Even if it means a tax increase, Salt Lake voters are willing to approve a $63.5 million bond funding a bevy of projects, including a sports complex, Hogle Zoo renovation and a redesign of Pioneer Park, according to a new poll.
However, Tuesday the City Council tentatively pulled one of Mayor Rocky Anderson's pet projects — Pioneer Park renovation — from the bond. Also, the council tentatively eliminated renovation of the Hansen Planetarium from the bond. Pulling both the projects would reduce the bond to about $53 million.

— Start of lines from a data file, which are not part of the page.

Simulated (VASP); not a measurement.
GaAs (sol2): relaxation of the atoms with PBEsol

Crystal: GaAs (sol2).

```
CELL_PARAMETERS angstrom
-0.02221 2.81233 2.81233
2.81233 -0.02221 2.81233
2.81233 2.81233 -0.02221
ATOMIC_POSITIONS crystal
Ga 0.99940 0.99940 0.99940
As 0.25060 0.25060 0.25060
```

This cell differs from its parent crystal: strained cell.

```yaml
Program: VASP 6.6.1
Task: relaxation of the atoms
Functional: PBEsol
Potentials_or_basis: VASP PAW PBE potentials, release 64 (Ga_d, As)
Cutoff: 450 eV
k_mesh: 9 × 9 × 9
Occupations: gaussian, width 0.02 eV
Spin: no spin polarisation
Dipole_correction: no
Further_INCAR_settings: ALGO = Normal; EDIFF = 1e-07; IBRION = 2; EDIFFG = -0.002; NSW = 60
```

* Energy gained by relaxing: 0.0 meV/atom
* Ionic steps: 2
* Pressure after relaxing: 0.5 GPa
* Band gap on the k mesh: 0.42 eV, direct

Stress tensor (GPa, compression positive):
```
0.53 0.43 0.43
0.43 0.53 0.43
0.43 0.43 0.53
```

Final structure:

The initial $63.5 million bond would have cost the owner of a $175,000 home about $30 a year for 20 years. Additionally, taxes would increase an unknown amount to pay for the ongoing maintenance of some projects, Anderson and the City Council agree.
According to a Deseret News/KSL-TV poll conducted Aug. 19-21 by Dan Jones & Associates, a majority of Salt Lake voters support the bond. The poll has a margin of error of plus or minus 5 percent.
The poll, of 415 Salt Lake residents, found 59 percent would probably or definitely vote for the bond, including Pioneer Park and the Hansen Planetarium, if it was placed on the Nov. 4 general election ballot. Only 34 percent said they would probably or definitely vote against the bond. Another 7 percent said they weren't sure yet.
Anderson has proposed using the bond to fund projects including:
A massive sports complex of 30 soccer fields, eight baseball diamonds and indoor practice facilities near the Davis County line between Redwood Road and I-215.
A pair of library branches in Glendale and Capitol Hill.
Renovation of the Hogle Zoo's large-animal (elephant, rhino) exhibit and its large-cat exhibit.
An open-space trust fund to create non-developable public land in the foothills and elsewhere.
Restoration of the Hansen Planetarium building so that it could serve some other public purpose.
Renovation and upgrading of Pioneer Park.
Renovation of the old City Library downtown into a science, cultural and education facility called The Leonardo at Library Square.
The City Council is considering Anderson's proposal and Tuesday, through a nonbinding straw poll, eliminated Pioneer Park and the Hansen Planetarium from the list.
Public Services director Rick Graham said Pioneer Park renovation would now probably have to be funded though the city's Capital Improvement Projects budget, if park renovation is funded at all.
The council Tuesday also tentatively decided to break the projects up on the ballot so city voters can pick and choose between which ones they would like to support or decline.
The council will take a formal vote later this month or next month to decide for certain if the bond vote will happen.